Thursday, July 31, 2008

Avocado sauce

I finally got my first gift from my garden this season. Today, I picked my first serrano chiles. Since I found California avocados at my local Marcs store for $1.00 each, I decided to make a very simple sauce that has become a staple around my house because it's so versatile. All it is, is a simple puree of avocados (2), cilantro (a large fist full), the zest and juice from one lime, salt, as many serrano chiles as you can stand (I used three, seeds and all) and enough water to make it the consistency you want. Just puree everything in a blender. It's a great topping for tacos, nachos and the like but I've also used it as a salad dressing, a dip, with fish and many other things.

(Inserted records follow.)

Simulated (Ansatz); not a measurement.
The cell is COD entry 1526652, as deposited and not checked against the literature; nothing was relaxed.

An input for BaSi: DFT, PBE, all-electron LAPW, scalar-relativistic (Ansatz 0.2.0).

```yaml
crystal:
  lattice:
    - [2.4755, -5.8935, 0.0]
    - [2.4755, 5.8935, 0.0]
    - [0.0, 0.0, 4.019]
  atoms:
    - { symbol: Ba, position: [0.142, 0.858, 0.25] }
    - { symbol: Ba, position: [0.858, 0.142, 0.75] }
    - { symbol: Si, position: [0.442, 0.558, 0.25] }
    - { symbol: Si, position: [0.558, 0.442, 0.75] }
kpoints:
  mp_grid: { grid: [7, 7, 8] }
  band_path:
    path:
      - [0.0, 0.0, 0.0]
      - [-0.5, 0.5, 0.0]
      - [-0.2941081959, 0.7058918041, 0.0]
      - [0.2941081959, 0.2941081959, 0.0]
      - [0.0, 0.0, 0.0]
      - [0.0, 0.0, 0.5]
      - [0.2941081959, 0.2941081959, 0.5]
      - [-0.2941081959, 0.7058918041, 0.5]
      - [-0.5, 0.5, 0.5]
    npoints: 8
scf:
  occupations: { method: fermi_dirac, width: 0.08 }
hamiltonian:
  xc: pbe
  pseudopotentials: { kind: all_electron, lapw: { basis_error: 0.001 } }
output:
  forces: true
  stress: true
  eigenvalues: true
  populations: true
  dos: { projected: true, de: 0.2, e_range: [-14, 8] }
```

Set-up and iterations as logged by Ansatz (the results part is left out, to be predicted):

A quick note on storing this, guacamole or other avocado based things. It is always best to prepare these things as close to serving time as possible but when you have to make it ahead here is the best way I have found to stop the avocados from oxidizing. Store the product in a heavy zip-lock type bag and squeeze out all of the air. If possible, set the bag in a bowl of ice water. The combonation of cold, a lack of oxygen and plenty of acid (lime juice) should keep it fresh and green for a day or two. I've also had luck putting this sauce in a squeeze bottle filled to the absolute top and kept cold.

Not a great picture but still a delicious sauce.